Gear Joint
A Gear Joint is a type of constraint that allows you to create a relationship between two rigid bodies that is based on their angular velocities. Specifically, it lets you specify a gear ratio between the angular velocities of the two bodies, which can be used to create realistic mechanical systems like gears, pulleys, and other types of machinery.
GearJoint3D
In Evergine, a Gear Joint is implemented using the GearJoint3D
component.
Properties
Property | Default | Description |
---|---|---|
ConnectedEntityPath | null | The entity path of the connected body. Only when the path is valid a Joint is established properly. |
Axis | 0, 1, 0 | The axis rotation of the gear. |
Ratio | 1 | Sets the desired angular speed ratio between the two objects. For example, if you want one object to rotate at half the speed of the other object, set the value of Ratio to 0.5. |
BreakPoint | 0 | If the value is greater than 0, Indicates the force that needs to be applied for this joint to break. |
CollideConnected | false | Determines whether a collision between the two bodies managed by the joint is enabled. |
Using Gear Joint
This snippet creates 3 gears of different sizes interconnected.
protected override void CreateScene()
{
this.Managers.RenderManager.DebugLines = true;
// Load your material
var material = this.Managers.AssetSceneManager.Load<Material>(DefaultResourcesIDs.DefaultMaterialID);
float sliderLength = 3;
// Create the slider holder...
Entity gear1 = new Entity()
.AddComponent(new Transform3D())
.AddComponent(new Spinner() { AxisIncrease = new Vector3(0, 1f, 0) })
.AddComponent(new MaterialComponent() { Material = material })
.AddComponent(new CylinderMesh() { Height = 0.1f, Diameter = 2})

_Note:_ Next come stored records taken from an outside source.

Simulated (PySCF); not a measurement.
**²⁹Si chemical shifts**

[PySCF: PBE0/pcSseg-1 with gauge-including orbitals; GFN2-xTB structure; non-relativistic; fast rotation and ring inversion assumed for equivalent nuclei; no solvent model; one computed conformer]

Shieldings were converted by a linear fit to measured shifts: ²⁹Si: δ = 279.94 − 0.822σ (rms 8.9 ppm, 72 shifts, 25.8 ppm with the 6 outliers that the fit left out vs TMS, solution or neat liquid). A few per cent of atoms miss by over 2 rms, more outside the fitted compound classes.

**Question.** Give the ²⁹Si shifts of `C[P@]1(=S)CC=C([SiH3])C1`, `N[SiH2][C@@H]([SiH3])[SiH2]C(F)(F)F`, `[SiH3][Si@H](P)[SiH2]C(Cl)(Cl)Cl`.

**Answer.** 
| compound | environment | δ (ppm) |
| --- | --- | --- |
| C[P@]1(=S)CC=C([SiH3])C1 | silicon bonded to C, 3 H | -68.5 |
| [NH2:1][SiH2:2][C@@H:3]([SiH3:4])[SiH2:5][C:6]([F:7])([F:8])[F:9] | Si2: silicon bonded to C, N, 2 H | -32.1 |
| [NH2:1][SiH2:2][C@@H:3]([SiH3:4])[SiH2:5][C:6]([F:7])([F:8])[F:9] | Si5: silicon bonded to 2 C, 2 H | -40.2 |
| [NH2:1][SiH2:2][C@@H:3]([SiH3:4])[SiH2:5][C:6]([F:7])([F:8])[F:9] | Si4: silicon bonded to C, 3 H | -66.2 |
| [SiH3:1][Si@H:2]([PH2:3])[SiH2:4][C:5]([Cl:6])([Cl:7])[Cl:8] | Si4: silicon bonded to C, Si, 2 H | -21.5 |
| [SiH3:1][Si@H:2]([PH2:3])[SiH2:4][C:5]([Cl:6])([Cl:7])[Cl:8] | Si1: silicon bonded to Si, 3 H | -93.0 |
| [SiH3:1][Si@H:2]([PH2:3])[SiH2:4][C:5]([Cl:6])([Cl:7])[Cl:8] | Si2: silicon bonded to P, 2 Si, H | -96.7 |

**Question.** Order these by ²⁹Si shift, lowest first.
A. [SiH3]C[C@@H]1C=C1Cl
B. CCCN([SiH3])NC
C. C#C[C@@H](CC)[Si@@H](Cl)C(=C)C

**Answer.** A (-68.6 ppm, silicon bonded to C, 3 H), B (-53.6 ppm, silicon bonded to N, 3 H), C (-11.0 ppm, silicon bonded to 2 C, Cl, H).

.AddComponent(new MeshRenderer())
.AddComponent(new RigidBody3D()
{
PhysicBodyType = RigidBodyType3D.Kinematic,
LinearFactor = Vector3.Zero, // Lock the object position to avoid gravity fall...
})
.AddComponent(new CylinderCollider3D());
Entity gear2 = new Entity()
.AddComponent(new Transform3D() { LocalPosition = new Vector3(1.5f, 0, 0) })
.AddComponent(new MaterialComponent() { Material = material })
.AddComponent(new CylinderMesh() { Height = 0.1f, Diameter = 1 })
.AddComponent(new MeshRenderer())
.AddComponent(new RigidBody3D()
{
PhysicBodyType = RigidBodyType3D.Dynamic,
LinearFactor = Vector3.Zero, // Lock the object position to avoid gravity fall...
})
.AddComponent(new CylinderCollider3D());
Entity gear3 = new Entity()
.AddComponent(new Transform3D() { LocalPosition = new Vector3(-1f, 0.25f, 0), LocalRotation = new Vector3(0, 0, MathHelper.PiOver2) })
.AddComponent(new MaterialComponent() { Material = material })
.AddComponent(new CylinderMesh() { Height = 0.1f, Diameter = 0.5f, Tessellation = 8 })
.AddComponent(new MeshRenderer())
.AddComponent(new RigidBody3D()
{
PhysicBodyType = RigidBodyType3D.Dynamic,
LinearFactor = Vector3.Zero, // Lock the object position to avoid gravity fall...
})
.AddComponent(new CylinderCollider3D());
gear1.AddComponent(new GearJoint3D()
{
ConnectedEntityPath = gear2.EntityPath,
Ratio = 0.5f,
Axis = Vector3.UnitY,
});
gear2.AddComponent(new GearJoint3D()
{
ConnectedEntityPath = gear3.EntityPath,
Ratio = 0.5f,
Axis = -Vector3.UnitX,
});
this.Managers.EntityManager.Add(gear1);
this.Managers.EntityManager.Add(gear2);
this.Managers.EntityManager.Add(gear3);
}